Theroux, Phyllis 1939-
THEROUX, Phyllis 1939-
PERSONAL: Born February 22, 1939, in San Francisco, CA; daughter of John deLafayette (in business) and Phyllis (in business; maiden name Hollins) Grissim; divorced; children: three. Education: Manhattanville College, B.A., 1961.
ADDRESSES: Home—3210 Northampton St. NW, Washington, DC 20015. Agent—Aaron Priest Agency, 150 East 35th St., New York, NY 10016.
CAREER: Writer. Has worked as a secretary, journalist, community activist, school teacher, and legal researcher. Washington, DC, elementary school teacher, 1989-93; NewsHour with Jim Lehrer, contributing essayist, 1992-96.
Founder of the nonprofit organization "Winners in Grade School," 1989, the Woodstock Project on Forgiveness consortium (with others), 1993, "Bridge Builders" study circles, 1994, "The Great American Portraits Program," 1997, Ashland Hanover Citizens for Responsible Growth (with others; and president), 1999, and the Nightwriters writers' workshop. Has been a guest lecturer and professor at several universities, colleges, and forums.
MEMBER: Authors Guild.
WRITINGS:
California and Other States of Grace: A Memoir, Morrow (New York, NY), 1980.

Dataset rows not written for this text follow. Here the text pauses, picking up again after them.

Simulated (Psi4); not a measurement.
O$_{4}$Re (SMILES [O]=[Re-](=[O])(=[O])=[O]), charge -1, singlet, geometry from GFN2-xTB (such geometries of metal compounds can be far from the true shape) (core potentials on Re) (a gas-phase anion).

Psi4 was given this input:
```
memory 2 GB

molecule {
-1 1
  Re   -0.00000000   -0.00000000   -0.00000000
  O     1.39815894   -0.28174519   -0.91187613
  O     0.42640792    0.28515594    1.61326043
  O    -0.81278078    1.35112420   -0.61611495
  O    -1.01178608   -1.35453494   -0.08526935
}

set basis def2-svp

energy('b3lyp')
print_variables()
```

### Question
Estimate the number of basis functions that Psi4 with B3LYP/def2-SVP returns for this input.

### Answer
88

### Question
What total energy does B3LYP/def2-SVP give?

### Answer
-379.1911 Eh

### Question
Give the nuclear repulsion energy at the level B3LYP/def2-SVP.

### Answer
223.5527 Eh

Peripheral Visions (autobiographical essays), Morrow (New York, NY), 1982.
Night Lights: Bedtime Stories for Parents in the Dark, Penguin Books (New York, NY), 1987.
(Editor and contributor) The Book of Eulogies: A Collection of Memorial Tributes, Poetry, Essays, and Letters of Condolence, Scribner (New York, NY), 1997.
Serefina under the Circumstances (for children), illustrated by Marjorie Priceman, Greenwillow Books (New York, NY), 1999.
Giovanni's Light: The Story of a Town Where Time Stopped for Christmas (for children), Scribner (New York, NY), 2002.
Frequent "Hers" columnist for the New York Times. Past contributing editor to magazines, including Ladies' Home Journal, Family Health, and Washingtonian. Contributor to periodicals, including Reader's Digest, Washington Post, Christian Science Monitor, International Herald Tribune, and McCall's. Contributor to anthologies.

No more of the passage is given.